Writing’s on the Wall

MussoliniHorizontal

I shouldn’t have been surprised by an image of Mussolini appearing out of nowhere. Appropriated for god knows what, this Shepherd Fairey-like portrait (could Il Duce be the next Andre the Giant?) on Broome Street was an awkward way of telling me that I was getting closer to the so-called old country. My teenage stomping grounds, Manhattan, and, quite literally, home. In three days I’d be on a plane, flying back to Milan.

Live anywhere long enough, and you’re bound to encounter references to it wherever you go. When I arrived in DC on Monday, my cab driver turned out to be an Eritrean from Milan. “You  ever go to the Africa Restaurant?” he asked, name-checking my favorite dining spot in town. “Milano, I have lots of family there,” said the Dominican driver of the taxi I took to JFK on Friday. “Its the one place in Europe with Latinos, like here.”
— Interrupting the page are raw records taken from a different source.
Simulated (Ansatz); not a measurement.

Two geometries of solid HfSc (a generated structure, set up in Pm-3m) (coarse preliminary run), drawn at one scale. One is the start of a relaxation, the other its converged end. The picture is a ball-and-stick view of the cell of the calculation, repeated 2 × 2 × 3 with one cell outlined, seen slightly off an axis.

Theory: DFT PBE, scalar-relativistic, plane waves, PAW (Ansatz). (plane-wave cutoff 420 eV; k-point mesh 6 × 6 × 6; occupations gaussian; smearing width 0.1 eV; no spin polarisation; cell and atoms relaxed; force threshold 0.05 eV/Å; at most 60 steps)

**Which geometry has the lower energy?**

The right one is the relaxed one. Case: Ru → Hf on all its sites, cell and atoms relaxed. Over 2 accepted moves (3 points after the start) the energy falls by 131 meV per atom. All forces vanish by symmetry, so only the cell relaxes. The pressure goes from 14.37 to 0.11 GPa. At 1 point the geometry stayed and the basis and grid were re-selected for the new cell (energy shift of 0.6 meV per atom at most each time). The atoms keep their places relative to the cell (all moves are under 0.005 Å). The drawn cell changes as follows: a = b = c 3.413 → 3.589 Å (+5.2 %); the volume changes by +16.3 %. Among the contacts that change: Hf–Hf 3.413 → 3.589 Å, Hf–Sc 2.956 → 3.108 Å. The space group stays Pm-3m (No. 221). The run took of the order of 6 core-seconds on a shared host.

These anecdotes wouldn’t mean anything if it weren’t for the fact that much of my book is dedicated to demonstrating that the distance between “here” and “there” is never quite what it seems. Even more so now, in reference to the movement of Arabs and Jews back and forth, between the Occident and Orient, between San Francisco and Tel Aviv.  Perhaps its the war that makes my version of this seem so much more important.